License status of CRAN packages
I don't have a strong opinion about partitioning the repository, but I don't think partitioning based on whether the license is commonly used for R packages is terribly helpful. AGPL and AGPL + GPL3 are not common licensing schemes for R packages currently, but from the perspective of a useR, there is no relevant distinction between these two rare cases and the more common case of GPL3. So why should packages be put in separate repositories based on this non-distinction? A partition based on whether the package is free according to the FSF definition seems more plausible to me. Ben
Christophe Dutang wrote:
Hi all, I think for the common licences, we should also add BSD licence... for example my pkg randtoolbox (which is currently with incompatible licences) will probably be in a near future with the BSD licence. Anyway I like the idea of two different repositories for GPL like licensed pkg and other packages. Christophe Le 24 avr. 09 ? 18:20, Gabor Grothendieck a ?crit :
On Fri, Apr 24, 2009 at 11:44 AM, Ben Goodrich <goodrich at fas.harvard.edu> wrote:
Kurt Hornik wrote:
AGPL, unfortunately, allows supplements, and hence cannot fully be standardized. We've been thinking about extending the current scheme to indicate a base license plus supplements, but this is still work in progress.

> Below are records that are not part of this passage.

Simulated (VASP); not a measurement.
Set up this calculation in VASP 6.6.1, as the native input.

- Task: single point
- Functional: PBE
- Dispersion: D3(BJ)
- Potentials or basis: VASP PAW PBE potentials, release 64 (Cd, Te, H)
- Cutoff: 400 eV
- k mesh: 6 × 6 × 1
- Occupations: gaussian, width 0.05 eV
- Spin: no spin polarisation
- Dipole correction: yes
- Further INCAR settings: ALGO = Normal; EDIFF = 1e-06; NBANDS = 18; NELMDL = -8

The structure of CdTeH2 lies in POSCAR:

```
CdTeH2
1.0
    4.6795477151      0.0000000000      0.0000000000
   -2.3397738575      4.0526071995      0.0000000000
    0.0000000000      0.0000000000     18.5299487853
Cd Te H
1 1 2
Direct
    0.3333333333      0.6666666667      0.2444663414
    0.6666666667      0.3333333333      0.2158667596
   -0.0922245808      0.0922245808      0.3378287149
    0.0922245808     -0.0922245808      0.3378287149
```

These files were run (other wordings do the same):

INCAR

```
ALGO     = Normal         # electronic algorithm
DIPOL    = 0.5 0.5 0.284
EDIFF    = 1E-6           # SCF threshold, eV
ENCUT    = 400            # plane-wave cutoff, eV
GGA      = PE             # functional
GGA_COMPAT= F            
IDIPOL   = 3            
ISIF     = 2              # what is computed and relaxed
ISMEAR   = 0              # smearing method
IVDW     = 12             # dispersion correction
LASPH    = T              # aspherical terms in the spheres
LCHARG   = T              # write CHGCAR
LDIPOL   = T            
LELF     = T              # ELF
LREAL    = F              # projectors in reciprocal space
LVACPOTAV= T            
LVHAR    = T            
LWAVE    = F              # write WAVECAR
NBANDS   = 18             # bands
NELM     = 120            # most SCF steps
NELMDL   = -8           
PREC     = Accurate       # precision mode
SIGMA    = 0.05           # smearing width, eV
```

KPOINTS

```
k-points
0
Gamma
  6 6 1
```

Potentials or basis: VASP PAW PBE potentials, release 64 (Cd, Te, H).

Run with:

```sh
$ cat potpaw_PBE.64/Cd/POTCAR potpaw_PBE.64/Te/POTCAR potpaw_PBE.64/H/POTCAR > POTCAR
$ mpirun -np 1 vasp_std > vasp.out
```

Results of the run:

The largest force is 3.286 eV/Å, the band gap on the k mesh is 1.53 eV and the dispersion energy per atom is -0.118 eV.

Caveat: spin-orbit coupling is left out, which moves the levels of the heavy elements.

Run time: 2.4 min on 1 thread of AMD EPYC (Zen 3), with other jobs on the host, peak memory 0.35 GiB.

This would be helpful. I would just reemphasize that a package that includes some AGPL code and some GPL3 code is standard as far as the FSF is concerned, e.g. from section 13 of the AGPL: "Notwithstanding any other provision of this License, you have permission to link or combine any covered work with a work licensed under version 3 of the GNU General Public License into a single combined work, and to convey the resulting work. The terms of this License will continue to apply to the part which is the covered work, but the work with which it is combined will remain governed by version 3 of the GNU General Public License." So, I think that CRAN should at least have a canonical spec that covers *this* situation. Other situations may be more complicated to handle elegantly.
Another possibility is to simply standardize the set of licenses that CRAN supports. GPL licenses (GPl-2, GPL-2.1, GPL-3, LGPL), MIT and X11 already cover 98% of all packages on CRAN. If there truly is an advantage to the AGPL license perhaps a standard version could be offered in the set. Perhaps, for the 2% of packages that want a different license a second repository could be made available.